Director position increases student retention rate by 3 percent

St. Edwards student retention rate exceeds national average. National statistics taken from the U.S. Department of Educations website. 

St. Edward’s student retention rate exceeds national average. National statistics taken from the U.S. Department of Education’s website. 

St. Edward’s University prides itself on its retention rate that is well above the national average. But in 2011, a decrease in retention cost the university $2 million, according to Vice President of Financial Affairs Rhonda Cartwright.  

This spurred the creation of the position of the Director of University Retention Programs in November of 2012, which is held by Nicole Trevino, to prevent students from leaving St. Edward’s. 

In 2011, the retention rate dipped to 79.6 percent. The university’s renewed retention emphasis has successfully helped bring the retention rate back above 80 percent. St. Edward’s has seen an increased retention rate by 3 percent to 82.6 percent since the formation of Trevino’s position. 

“We have seen positive effects on our university retention as a result of having a more coordinated community-wide effort on campus,”Trevino said.

For any university, retention is crucial, but it is even more so for St. Edward’s because it operates heavily on income from tuition and not a well-developed endowment fund. However, the shortfall was manageable for the university’s conservative budgeting, according to Cartwright.

“The university compensated for the shortfall by trimming the overall operating budget at all levels,” Cartwright said.

The retention plan focuses on each student on a case-by-case basis because, according to Trevino, St. Edward’s cannot point to one main reason why students transfer. Professors are expected to take attendance and notify their respective school’s liaison to Trevino’s office if any of their students are perceived as struggling.

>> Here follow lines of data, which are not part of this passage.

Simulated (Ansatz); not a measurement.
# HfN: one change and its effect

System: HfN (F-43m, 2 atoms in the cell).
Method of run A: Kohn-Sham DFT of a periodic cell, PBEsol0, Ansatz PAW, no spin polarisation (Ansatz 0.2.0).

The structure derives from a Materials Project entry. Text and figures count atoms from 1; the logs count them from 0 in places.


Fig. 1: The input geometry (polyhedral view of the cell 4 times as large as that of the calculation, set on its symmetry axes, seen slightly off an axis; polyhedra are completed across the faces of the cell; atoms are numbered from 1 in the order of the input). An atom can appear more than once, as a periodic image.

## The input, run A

“It’s my job to contact the student and see how we can help the student as much as possible,” Kim Livingston, liaison for the school of humanities, said. “We try to connect students with resources on campus.”     

According to Livingston, St. Edward’s retention rate is one of the best in the country, and their new efforts will help ensure that this high retention rate continues. Livingston said that if a humanities student is struggling she finds whom on campus that student would be most receptive to working with.

Livingston said that the efforts are not new, “The dean of students has always helped students in distress.”

English writing and rhetoric professor Kendall Kelly believes that St. Edward’s attendance policies and retention efforts benefit both the student and the university. Kelly previously taught at Texas State University, where she was not required to take attendance, but she did so anyway.

“Generally if you don’t take attendance, students don’t show up. And, if they don’t show-up, they don’t learn,” Kelly said. Although Trevino could not point to one reason that students transfer, Kelly said that in her experience the burden to pay for college tuition at St. Edward’s is a large factor.

 This was the case for Meg Frey who came to St. Edward’s as a freshman in the fall of 2011, but she quickly realized that an education from St. Edward’s simply was not feasible for her family.

She was under the impression that she would receive more scholarship than she did and transferred to Texas State after one semester at St. Edwards because she could not afford tuition.

 St. Edward’s “provided me with enough financial aid, so I could pay what I owed,” she said.